Director Guillermo del Toro accepts Best Director for 'The Shape of Water'

Guillermo Del Toro, the director of the critically acclaimed film, The Shape of Water, is in some hot water, as his film is facing a number of plagiarism accusations. Given the film’s multiple Academy Award nominations, the idea that the film is in any way unoriginal has emboldened the outcry against it.

One of the works the film has been accused of plagiarizing is a short by a Dutch student filmmaker, called The Space Between Us. A synopsis from the film’s YouTube account reads: “In a post-nuclear future, mankind tries to survive with the help of oxygen masks. High up in the mountains they have built a research centre in search of gills suited for mankind, so they can breathe freely once again and start a new life under water. Humble cleaner Juliette has her loyalties tested when she falls for Adam, a captive merman whose gills are mankind's last hope for survival.” So while, there are some definite thematic overlaps, they’ve been largely dismissed as coincidental. The short’s producers have even spoken to Del Toro about the matter and determined that any similarities were accidental in nature.

However, the similarities to Paul Zindel’s 1969 play Let Me Hear You Whisper are a lot more suspect to some. The play and Shape of Water are basically about the same thing. In the former, the female protagonist falls in love with a dolphin that is being experimented on. In Del Toro’s movie she falls in love with a fish-man who’s being experimented on. In the play, the woman is deeply introverted, whereas in Del Toro’s film, she’s mute. Both female characters develop relationships with their respective creatures, and both try to free them.
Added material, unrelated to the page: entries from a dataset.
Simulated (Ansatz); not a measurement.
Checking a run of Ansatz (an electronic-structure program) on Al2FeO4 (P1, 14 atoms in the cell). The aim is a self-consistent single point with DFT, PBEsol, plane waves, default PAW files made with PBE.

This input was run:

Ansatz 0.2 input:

The playwright’s family is up in arms about the glaring similarities. Zindel’s son said he was “shocked” by them. Meanwhile, the studio behind the film, Fox Searchlight, remains firm on their claim that director Del Toro had zero knowledge about the play. Further, as io9 reports, the idea behind the film was allegedly invented by Daniel Kraus, Del Toro’s friend and author of the The Shape of Water novel, from which the film was adapted.

Whatever, y’all. My favorite aquatic creature movie is still Splash.